Posted by brano rataj at August 02. 2009

we are in process of building our first home. went through almost year pahse of budgeting, and now we finally started. we also were considering sips at the beginning. after a time of considering pros and cons, we are not going with sips. the system we decided to go is double 2x4 staggered framed wall construction on 2x8 plates. this eliminates any thermal bridging. we will spary 2" closed cell foam for R value of 14, than for remaining cavity we will use 2 layers of 3.5 " thick bats (R 13 each layer), for total R value of wall of 40. we can still eliminate one layer of bats and get decent R27. same system for roof. believe it or not this system is going to cost much less than SIP system with lower R values and thermal britging at panel connections and at panels structural reinfocements. also installing electric, plumbing and mechanical systems is easier. 

other thing to consider with sips are perfect foundation, crane, additional lumber for connections, opening perimeters, top and bottom plates. if the price for sips was more competitive to conventional framing we would decide for sips, but there is so many things that you need to count with as an additional cost or time spent.

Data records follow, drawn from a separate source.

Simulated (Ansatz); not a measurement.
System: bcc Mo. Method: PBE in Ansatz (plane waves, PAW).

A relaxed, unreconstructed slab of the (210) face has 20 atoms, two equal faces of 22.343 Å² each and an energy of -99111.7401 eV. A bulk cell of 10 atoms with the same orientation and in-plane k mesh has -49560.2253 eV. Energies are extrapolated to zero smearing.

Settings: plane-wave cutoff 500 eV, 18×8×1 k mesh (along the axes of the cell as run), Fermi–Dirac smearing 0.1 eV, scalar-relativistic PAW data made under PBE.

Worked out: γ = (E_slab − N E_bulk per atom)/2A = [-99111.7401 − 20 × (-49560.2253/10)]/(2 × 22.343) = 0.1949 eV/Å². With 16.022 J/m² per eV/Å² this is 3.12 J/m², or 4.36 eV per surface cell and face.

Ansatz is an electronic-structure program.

other good system i would recommend over sips is standard 2x4 framing (or 2x6 if structurally necessary) with 3"rigid insulation on exterior side over sheathing. this alone gives you R 18 plus no thermal bridges.  by placing additional 3.5" batts in 2x4 wall cavity you will get total R of 34. also very affordable system, besides you dont need to call specialist to spray foam, becaouse you can place rigid on exterior yourself.